Note: This is a beta release of Red Hat Bugzilla 5.0. The data contained within is a snapshot of the live data so any changes you make will not be reflected in the production Bugzilla. Also email is disabled so feel free to test any aspect of the site that you want. File any problems you find or give feedback here.

Bug 158191

Summary: passwd checking module returns bad passwd inappropriately.
Product: [Fedora] Fedora Reporter: akonstam
Component: passwdAssignee: Tomas Mraz <tmraz>
Status: CLOSED NOTABUG QA Contact: Mike McLean <mikem>
Severity: medium Docs Contact:
Priority: medium    
Version: 4   
Target Milestone: ---   
Target Release: ---   
Hardware: i386   
OS: Linux   
Fixed In Version: Doc Type: Bug Fix
Doc Text:
Story Points: ---
Clone Of: Environment:
Last Closed: 2005-05-19 14:52:02 UTC Type: ---
Regression: --- Mount Type: ---
Documentation: --- CRM:
Verified Versions: Category: ---
oVirt Team: --- RHEL 7.3 requirements from Atomic Host:
Cloudforms Team: --- Target Upstream Version:

Description akonstam 2005-05-19 14:27:40 UTC
From Bugzilla Helper:
User-Agent: Mozilla/5.0 (X11; U; Linux i686; en-US; rv:1.4.3) Gecko/20041005

Description of problem:
When entering a passwd to the passwd program the brogram returns message:
BAD PASSWORD: it is based on a dictionary word
For example , with the passwd: kgf08p
that message is returned. This passwd has all consinents and 2 numbers. What word could it be based on. This has happened to me on other passwds unrelated to words.
returns: Bad passwd: is too simple.
returns: Bad passwd: based on a (reversed) dictionary word.

It is frustrating.

What rules are being used. They seem screwey.

Version-Release number of selected component (if applicable):

How reproducible:

Steps to Reproduce:
2.Current unix passwd:
3.New passwd: fgk08p

Actual Results:  Bad passwd: based on a (reversed) dictionary word.

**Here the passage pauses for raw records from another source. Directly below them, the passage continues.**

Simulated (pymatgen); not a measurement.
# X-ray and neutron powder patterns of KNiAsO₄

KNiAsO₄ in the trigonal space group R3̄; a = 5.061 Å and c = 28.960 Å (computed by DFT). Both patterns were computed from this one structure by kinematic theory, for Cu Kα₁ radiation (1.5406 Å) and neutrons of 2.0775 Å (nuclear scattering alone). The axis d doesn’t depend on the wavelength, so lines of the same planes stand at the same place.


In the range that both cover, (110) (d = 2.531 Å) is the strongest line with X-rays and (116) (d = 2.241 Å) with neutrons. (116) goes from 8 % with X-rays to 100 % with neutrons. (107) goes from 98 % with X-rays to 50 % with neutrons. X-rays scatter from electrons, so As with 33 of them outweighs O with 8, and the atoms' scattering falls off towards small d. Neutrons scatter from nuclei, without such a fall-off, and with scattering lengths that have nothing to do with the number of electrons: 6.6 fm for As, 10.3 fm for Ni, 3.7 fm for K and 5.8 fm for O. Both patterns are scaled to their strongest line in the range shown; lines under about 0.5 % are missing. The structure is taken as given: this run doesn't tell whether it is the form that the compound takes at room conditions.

Expected Results:  Passwd would be accepted and a request to enter it again

Additional info:

Comment 1 Tomas Mraz 2005-05-19 14:52:02 UTC
The "too simple" is configurable by setting appropriate options to pam_cracklib
in the /etc/pam.d/system auth.
The dictionary check is done by the cracklib library.

Generally it can be said that 6 letters passwords are too short.

Comment 2 akonstam 2005-05-19 16:28:19 UTC
I am not so concerned with 6 character passwd  being too short. My real concern
is the clain that it is based on a dictionary word. This is not just one passwd
but every passwd I have tried. Now the passwd fgk08p is not based on any word I
know so something is wrong with the argorithim. And it is very anoying if I am
trying to explain to a 1000 students how to make an acceptable passwd.

Comment 3 Tomas Mraz 2005-05-19 16:43:15 UTC
The dictionary check does character substitutions and so on so for the password
to pass it has to be different in more than x characters than any word in the
dictionary. The actual x value is in the cracklib sources and if it's for
example 4 than basically no 6 letters password can pass the check.

Feel free reopen the bug and reassign it to cracklib however I don't think the
algorithm or the x value will be changed.